The issue at hand in a car isn't whether 2 drivers need to be in sync or whether steer-by-wire is 'safe', 'important', or 'whatever'. It's a fundamental tendency for humans to stop paying attention to the dynamic, constantly-changing situation the vehicle is put into since 'autonomous' can do it 'better'. The Airbus situation, where the pilots had to take over in an emergency, is easily multiplied on the road because there are astronomically more interactions for a computer to be unable to handle while driving.
I think Ian was getting at the fact that the AF447 situation wasn't a failure of the automation itself, it was a failure to understand how the aircraft would behave with the automation in "alternate law" mode. In "normal law", which is how the majority of the pilots' training was conducted, a reasonable procedure for an emergency climb is to pull straight back on the stick, and engage maximum power (takeoff/go-around throttle settings, known as TOGA). Instead, due to pitot icing (i.e. neither the pilots nor the automation were able to get accurate airspeed indications), the system defaulted to alternate law, a more manual mode, and the pilots didn't respond correctly. One pushed forward to gain speed, one pulled back to gain altitude, when in reality they needed both, but needed speed first to avoid stalling, then altitude to avoid crashing. The pilots did not understand the implications of those opposing control inputs.

On a fly-by-wire Boeing, the pilots would have been fighting each other, due to the interconnected yokes, and probably would have realized what was going on. The autopilot would still not have worked, and the pilots would not have had an airspeed reference (due to pitot ice). Therefore the aircraft would not have been able to deliver the stall warning (though it probably would have said something about angle of attack).

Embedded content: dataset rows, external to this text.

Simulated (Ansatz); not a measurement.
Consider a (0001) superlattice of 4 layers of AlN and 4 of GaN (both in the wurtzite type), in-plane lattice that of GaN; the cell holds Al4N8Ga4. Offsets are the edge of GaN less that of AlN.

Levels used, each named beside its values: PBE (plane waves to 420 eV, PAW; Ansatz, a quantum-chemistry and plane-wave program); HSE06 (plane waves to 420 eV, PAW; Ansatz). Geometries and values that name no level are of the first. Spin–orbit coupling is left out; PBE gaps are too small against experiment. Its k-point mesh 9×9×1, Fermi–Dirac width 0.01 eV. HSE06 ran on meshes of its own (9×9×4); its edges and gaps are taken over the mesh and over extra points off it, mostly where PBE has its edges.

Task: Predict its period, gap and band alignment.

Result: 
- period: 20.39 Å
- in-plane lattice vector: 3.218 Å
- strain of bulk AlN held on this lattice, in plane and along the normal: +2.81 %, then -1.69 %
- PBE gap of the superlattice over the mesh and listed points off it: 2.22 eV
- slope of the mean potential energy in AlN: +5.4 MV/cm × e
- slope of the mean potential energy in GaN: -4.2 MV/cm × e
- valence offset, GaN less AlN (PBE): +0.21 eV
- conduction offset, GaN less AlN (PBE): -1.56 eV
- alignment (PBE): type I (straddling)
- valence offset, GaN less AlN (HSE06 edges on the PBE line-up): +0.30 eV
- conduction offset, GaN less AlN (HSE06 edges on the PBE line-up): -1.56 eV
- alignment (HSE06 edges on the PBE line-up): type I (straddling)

In other words, these were conditions that would incapacitate any autopilot, and seriously diminish the ability of any pilot to fly manually. A more correct analogy to make with the Google cars is to wonder whether they would let the cars continue to operate in conditions that were unusually snowy, or with a malfunction in the drivetrain or steering. I think the answer is clearly no. (Of course, a car can pull over and wait; a plane has to land first.)